On Wed, 12 Sep 2007, Henning Thielemann wrote:

> Before digging into my particular problem, I have a general question. 
> pvs-system-guide.pdf, section "2.2 Parsing and Typechecking" states that TCCs 
> must be proved before theorems in a theory. If so, why am I allowed to use 
> lemmas of a theory in proofs of a TCC? In contrast to that, if I prove a 
> lemma and try to use a lemma which is defined later in the same PVS file, the 
> interactive PVS prover considers the later lemma as non-existent. As a side 
> note: I would also like to use lemmas of a theory in proofs of TCCs of the 
> same theory. If the order is like those of "Proof Status", that is
>  lemmaA_TCC1
>  lemmaA
>  lemmaB_TCC1
>  lemmaB_TCC2
>  lemmaB
> would there be any chance of a circular reasoning?
>
> Now the particular problem: I'm working on a theory of multi-sets, which I 
> have designed analogously to Prelude's "sets" and "finite_sets" theories. 
> (I'm afraid, I'm duplicating work, however it is a nice exercise to get 
> started with PVS.) I have the functions 'remove', which removes one element 
> from a multiset, and 'remove_all', which removes all instances of an element 
> from a multiset. Now I have the judgements
>
>  x: VAR T
>
>  A: VAR finite_multiset
>
>  finite_remove: JUDGEMENT remove(x, A) HAS_TYPE finite_multiset
>
>  finite_remove_all: JUDGEMENT remove_all(x, A) HAS_TYPE finite_multiset
>
> The proofs of the statements are practically identical, because both 'remove' 
> and 'remove_all' generate subsets of A. However the proof of 'finite_remove' 
> is considered complete, whereas the one of 'finite_remove_all' is considered 
> incomplete, due to an circularity with the definition of 'finite_multiset'. I 
> compared the proof and definition chains of 'finite_remove' and 
> 'finite_remove_all' and I found no differences with respect to the objects of 
> the same module. I reduced the proof of 'finite_remove_all' in order to see, 
> which lemma invokation causes the circularity. I ended up with a simple 
> (POSTPONE) and the proof is still considered circular (although now 
> UNPROVED). How can I find out more about the circularity?

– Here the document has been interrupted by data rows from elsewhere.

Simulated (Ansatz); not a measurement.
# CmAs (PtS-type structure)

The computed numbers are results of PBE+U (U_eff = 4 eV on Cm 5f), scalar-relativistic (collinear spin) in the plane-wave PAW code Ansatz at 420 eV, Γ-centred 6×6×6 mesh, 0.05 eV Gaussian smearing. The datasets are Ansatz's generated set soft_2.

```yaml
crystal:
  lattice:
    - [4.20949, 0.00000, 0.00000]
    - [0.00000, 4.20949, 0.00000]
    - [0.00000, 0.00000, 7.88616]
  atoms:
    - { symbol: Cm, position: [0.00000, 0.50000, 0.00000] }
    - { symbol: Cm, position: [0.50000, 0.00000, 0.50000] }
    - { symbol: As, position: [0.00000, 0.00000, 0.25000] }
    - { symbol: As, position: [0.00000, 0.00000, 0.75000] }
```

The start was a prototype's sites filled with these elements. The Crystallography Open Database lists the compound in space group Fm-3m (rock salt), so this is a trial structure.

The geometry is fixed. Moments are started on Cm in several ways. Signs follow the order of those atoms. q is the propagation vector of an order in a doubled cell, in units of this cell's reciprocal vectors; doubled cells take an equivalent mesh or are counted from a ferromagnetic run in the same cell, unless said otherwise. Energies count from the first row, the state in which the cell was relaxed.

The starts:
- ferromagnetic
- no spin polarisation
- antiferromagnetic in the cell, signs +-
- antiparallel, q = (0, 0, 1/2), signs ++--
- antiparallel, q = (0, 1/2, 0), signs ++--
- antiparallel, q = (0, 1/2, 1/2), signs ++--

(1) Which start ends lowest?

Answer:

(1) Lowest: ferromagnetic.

It becomes even more crazy. I have a function 'rest_all' which removes all 
instances of an arbitrary element of the multiset (namely the one selected 
by 'choose'). This is defined in terms of 'remove_all'. I want to proof:

   finite_rest_all: JUDGEMENT rest_all(A) HAS_TYPE finite_multiset

The proof script is:
   ("" (SKOSIMP) (EXPAND "rest_all") (PROPAX))

That is, 'rest_all' is expanded to 'remove_all' and then the judgement on 
'remove_all' is applied automatically. The proof is considered circular 
with respect to the definition of finite_multiset. This seems to be 
reasonable, since the proof implicitly relies on the one of 
finite_remove_all, which is considered circular by PVS.
  Now, I make the proof a bit more complicated:

  (""
    (SKOSIMP)
    (CASE "is_finite(intersection(rest_all(A!1),A!1))")
    (("1" (EXPAND "rest_all" +) (PROPAX)) ("2" (JUDGEMENT-TCC))))

That is, I introduce a provable statement, which I do not need. The main 
step of the proof is still expanding 'rest_all'. However the proof is now 
considered 'complete'. I'm lost.